A review of Joan London’s Gilgamesh

It is 1939, just prior to the outbreak of World War 2. A young Australian woman and her baby make the near impossible journey to Armenia to find the baby’s father. It is a journey based on love, and romantic idealism. It is a pilgrimage; an epic story of courage, human dignity, and loss. Joan London’s Gilgamesh follows the story of Edith and her son Jim, as they search for meaning, and a sense of belonging in their lives.

Reviewed by Magdalena Ball

Gilgamesh
By Joan London
Picador Australia, July 2001
RRP A$28.00
ISBN 0 330 36275 5

It is 1939, just prior to the outbreak of World War 2. A young Australian woman and her baby make the near impossible journey to Armenia to find the baby’s father. It is a journey based on love, and romantic idealism. It is a pilgrimage; an epic story of courage, human dignity, and loss. Joan London’s Gilgamesh follows the story of Edith and her son Jim, as they search for meaning, and a sense of belonging in their lives. The reference to The Epic of Gilgamesh comes from a visit by their lively English cousin and his Armenian friend to Edith and her sister’s sleepy Australian farming town of Nunderup, South-west Australia. Leopold and Aram spoke of their own travels around Mesopotamia in Aram’s taxi where they imagined themselves as the young king and his friend Enkidu, embarking on their heroic quests, Leopold showing off his own prized copy of the oldest known work of poetry. The impact of this visit on the life of Edith was dramatic, setting off a kind of hunger and wanderlust which would change her and those around her.

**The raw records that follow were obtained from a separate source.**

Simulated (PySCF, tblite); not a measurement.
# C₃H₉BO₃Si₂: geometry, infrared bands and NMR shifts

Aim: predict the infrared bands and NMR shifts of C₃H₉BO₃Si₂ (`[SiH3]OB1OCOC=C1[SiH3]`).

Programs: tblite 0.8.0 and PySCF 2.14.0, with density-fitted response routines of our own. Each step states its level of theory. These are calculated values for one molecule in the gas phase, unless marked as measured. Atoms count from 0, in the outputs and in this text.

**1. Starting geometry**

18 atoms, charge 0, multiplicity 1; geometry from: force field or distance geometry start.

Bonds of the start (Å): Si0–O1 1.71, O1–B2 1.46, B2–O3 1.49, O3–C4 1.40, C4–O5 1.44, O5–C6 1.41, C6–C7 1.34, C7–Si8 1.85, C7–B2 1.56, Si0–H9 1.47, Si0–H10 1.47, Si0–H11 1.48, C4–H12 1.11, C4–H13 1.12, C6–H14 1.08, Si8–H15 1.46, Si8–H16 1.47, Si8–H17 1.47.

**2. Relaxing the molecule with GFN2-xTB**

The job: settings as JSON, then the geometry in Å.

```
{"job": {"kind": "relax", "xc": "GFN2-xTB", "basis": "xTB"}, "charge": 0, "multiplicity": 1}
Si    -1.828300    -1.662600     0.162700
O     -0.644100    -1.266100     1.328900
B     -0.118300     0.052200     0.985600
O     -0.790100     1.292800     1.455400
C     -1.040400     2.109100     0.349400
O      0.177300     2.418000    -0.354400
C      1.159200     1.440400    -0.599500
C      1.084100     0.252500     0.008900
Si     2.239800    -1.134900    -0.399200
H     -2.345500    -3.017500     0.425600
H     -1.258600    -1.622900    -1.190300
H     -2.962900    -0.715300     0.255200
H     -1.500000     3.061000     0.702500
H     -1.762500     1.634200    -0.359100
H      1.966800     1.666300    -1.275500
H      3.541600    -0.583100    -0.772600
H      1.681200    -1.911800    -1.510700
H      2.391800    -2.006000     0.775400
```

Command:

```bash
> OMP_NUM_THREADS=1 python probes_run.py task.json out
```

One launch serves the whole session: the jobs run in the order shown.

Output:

Joan London has won a number of prizes, for her previous two short story collections, including the coveted Age Book of the Year for Sister Ship. The anticipation for this, her first full length novel, was great. Gilgamesh fully lives up to the expectations surrounding its release. London’s writing quality is delicate and rich, combining a strong clear, easy to read linear narrative, with descriptive introspection. The narrative voice is third person, but the point of view changes subtly from Edith’s to Jim’s, with an occasional foray into the point of view of Edith’s immigrant mother Ada, her Australian father Frank, and her sister Frances. The tone of the novel is, as is the case with many Australian novels, quiet, relying on hints of dialogue, and description, to convey character, setting and plot. The main character Edith, is well created, and believable, despite her extraordinary courage and determination. The combination of the daily ministrations of Edith’s quiet and mainly empty life in Nunderup, with the dangerous journey to Armenia works beautifully, as does the way in which those daily details once again become part of her life, even in war-torn Armenia. The recognisable strands of aspects of both her father and mother appearing in Edith’s personality, make Edith seem real, and the way in which she lives out aspects of their own thwarted dreams forms a neat parallel with her son Jim’s longings, and ultimate journey, and its reference to her and his missing father Aram.

One of the bigger themes in the novel is the bigotry which is rife in small town Australia. The novel begins with musings of the cab driver Bickford; his categorisations, and the way he puts things into opposing pairs: “fat and thin, old and young, dark and fair”, simplifying, and classifying so that the deeper, more subtler understandings are lost, rendered unnecessary. There are many other instances of prejudice, from Ada’s loneliness; her inability to do Aussie things like bake scones, or swing her newborn in a basket from a tree while bringing the harvest in, like her neighbour Violet McKay, “as good as a man”. There is the prejudice against the poverty which subdues Edith; Madge’s superiority gleaming, as she docks Edith’s pay, or puts her in her place. There is the smallmindedness, and rightousness of Matron Linley and Dr Bly, as they make decisions about what is best for Edith and her son. However, bigotry isn’t only felt in Australia. Edith experiences marginalisation against her sex as she hides on Touchpole, early in her journey, and has to guard Jim against the lechery of Cookie and the others, despite her seasickness. Edith’s youth, vulnerability, “anglo-saxon fairness”, and femaleness, also becomes a brand as she travels through the middle east. Mr five percent’s proverb: “In the between a Woman and the World, Allah will always back the World?” (114), reminds her how precarious her life is, and how easily she could be disposed of: “What was her story in the great swirling darkness of the world? The old man in the train could take her life and use it and throw it away.” (117). There is Nevart’s prejudice against Jim: “a strange child” good only for Industrial School, where he nearly ends up in Australia, and of course the extensive bigotry which Jim has to face from his classmates, and teachers; particularly Sir.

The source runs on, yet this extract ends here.